October 08, 2003|From Associated Press

WASHINGTON — Trying to avoid a military tribunal for Al Qaeda defendant Zacarias Moussaoui, the Justice Department on Tuesday requested an expedited appeal to salvage a civilian prosecution hobbled by a trial judge.

U.S. Atty. Paul McNulty asked the U.S. 4th Circuit Court of Appeals, in Richmond, Va., to schedule oral arguments the week of Dec. 2. Moussaoui is the only U.S. defendant indicted as a conspirator in the Sept. 11 attacks, although he's also accused of participating in a broader Al Qaeda conspiracy against the United States.

Last week, U.S. District Judge Leonie Brinkema barred prosecutors from seeking the death penalty and banned "any evidence or argument that the defendant was involved in, or had knowledge of, the planning or execution of the attacks of Sept. 11, 2001."

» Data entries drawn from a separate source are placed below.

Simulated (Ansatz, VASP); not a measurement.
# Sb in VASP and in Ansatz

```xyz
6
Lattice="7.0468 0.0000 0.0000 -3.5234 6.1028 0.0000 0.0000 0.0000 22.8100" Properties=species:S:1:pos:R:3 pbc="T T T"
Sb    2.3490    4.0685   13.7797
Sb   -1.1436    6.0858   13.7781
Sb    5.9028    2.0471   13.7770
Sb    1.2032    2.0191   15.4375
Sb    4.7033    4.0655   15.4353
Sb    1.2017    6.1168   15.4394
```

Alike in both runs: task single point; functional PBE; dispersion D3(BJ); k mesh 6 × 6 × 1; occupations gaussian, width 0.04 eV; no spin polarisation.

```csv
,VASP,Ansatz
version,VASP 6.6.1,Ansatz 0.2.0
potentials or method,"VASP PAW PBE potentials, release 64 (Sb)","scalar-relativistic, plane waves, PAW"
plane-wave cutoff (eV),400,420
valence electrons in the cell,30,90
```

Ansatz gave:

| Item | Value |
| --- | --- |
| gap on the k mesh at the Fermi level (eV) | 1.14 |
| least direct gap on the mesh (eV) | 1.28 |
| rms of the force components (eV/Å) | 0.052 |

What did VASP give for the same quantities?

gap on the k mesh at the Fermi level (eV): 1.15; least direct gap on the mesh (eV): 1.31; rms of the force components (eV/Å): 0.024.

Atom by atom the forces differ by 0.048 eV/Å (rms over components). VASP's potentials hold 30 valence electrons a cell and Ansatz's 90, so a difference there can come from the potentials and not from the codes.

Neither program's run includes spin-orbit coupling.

McNulty said after the ruling that restoring the government's Sept. 11 evidence against Moussaoui was essential, leaving the possibility of moving the trial to a military court if the government was unsuccessful in winning restoration of its evidence on appeal.

Brinkema had banned the evidence after the government defied her orders to make three Al Qaeda prisoners available for questioning by Moussaoui. Brinkema had concluded that Moussaoui had the constitutional right to question captives who might back his claim that he was not a conspirator in the suicide hijackings.

This is the second time the government has appealed the witness-access question. Prosecutors contend that anything the captives say could reveal classified information, and they argue that courts have no right to interfere with interrogation of wartime prisoners.

The Richmond court dismissed the government's first appeal, which challenged Brinkema's order to make available the Sept. 11 organizer, Ramzi Binalshibh. The dismissal was technical, however, with the court ruling that it would not intervene until Brinkema imposed her sanctions for the government's defiance.

Since that dismissal, Brinkema has not only handed down her sanctions but also authorized Moussaoui to question two additional prisoners: Khalid Shaikh Mohammed, the mastermind of the attacks, and Mustafa Ahmed al-Hawsawi, a suspected paymaster for Al Qaeda.

In the motion seeking an expedited appeal, McNulty said: "Because the government refused to allow access to two additional enemy combatants during proceedings after the previous appeal, the issues presented now have to be considered in the context of three rather than one ... witness."